PDF usability on the web sucks
PDFs maybe the file format of choice for ebooks, and secure documents but when it comes to viewing them in a browser for most people they just plain suck! I know that when I accidentally click a link to a PDF my first reaction is to frantically click the close icon in Firefox! Before some one suggests Foxit I’ve done it for you and recommend it for anyone currently using Adobe Reader. Consequently anyone seriously considering using PDFs as part of a strategy might want to reconsider using them as a primary source. Given that the search engines are relaxed regarding duplicate content issue in PDFs it makes sense to where possible include a HTML version of your PDF which should rank higher then the PDF.
Deep linking in PDFs
Ok so that is a misleading heading but a useful tip in case you didn’t know it, you can jump to a specific page in a file using the name anchor attribute.
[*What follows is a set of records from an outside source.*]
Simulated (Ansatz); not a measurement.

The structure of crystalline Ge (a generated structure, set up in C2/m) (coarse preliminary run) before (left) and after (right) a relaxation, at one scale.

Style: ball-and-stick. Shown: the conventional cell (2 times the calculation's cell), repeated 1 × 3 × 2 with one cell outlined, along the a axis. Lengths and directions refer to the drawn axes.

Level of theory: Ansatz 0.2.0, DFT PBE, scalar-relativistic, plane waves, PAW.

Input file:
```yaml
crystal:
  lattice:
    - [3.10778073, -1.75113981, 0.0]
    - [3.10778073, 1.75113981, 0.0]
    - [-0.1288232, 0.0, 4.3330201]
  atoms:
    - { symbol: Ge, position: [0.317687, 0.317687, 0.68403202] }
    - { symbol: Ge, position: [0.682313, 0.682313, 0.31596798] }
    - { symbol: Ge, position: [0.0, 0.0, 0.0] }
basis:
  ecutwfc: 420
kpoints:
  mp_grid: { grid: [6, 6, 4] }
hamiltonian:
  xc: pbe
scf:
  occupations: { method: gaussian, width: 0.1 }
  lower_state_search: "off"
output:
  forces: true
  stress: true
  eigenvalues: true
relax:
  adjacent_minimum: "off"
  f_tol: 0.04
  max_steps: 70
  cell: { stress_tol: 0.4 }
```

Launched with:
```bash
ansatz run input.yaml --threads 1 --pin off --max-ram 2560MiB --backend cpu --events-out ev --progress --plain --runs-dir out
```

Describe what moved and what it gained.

Like any anchor link it is treated as being the same page by the search engines.
The long wait
One of the biggest issues with PDFs seem to be the time they take to rank which seems to be between 1 and 2 weeks on an authority domain in Google and anywhere up to 6 elsewhere. If you are hoping to make a quick buck then you might want to plan ahead.
So PDF SEO worth it?
It’s a lot of work for little gain, I would not be surprised if some clever spammer developed a method to turn their daily scrapings into PDFs with enough interlinked PDFs they could provide some weight to pages. Personally I am not a fan, I think unless you have a reason to be protecting your content (In which case should it be available to a search engine?) their is little point to PDFs on the web, HTML does a much more efficient job without upsetting your users. However those using PDFs can be safe in the knowledge their PDFs are helping their rankings and the duplicate content should not be an issue.
Do you use PDFs? I would like to hear and gather peoples thoughts?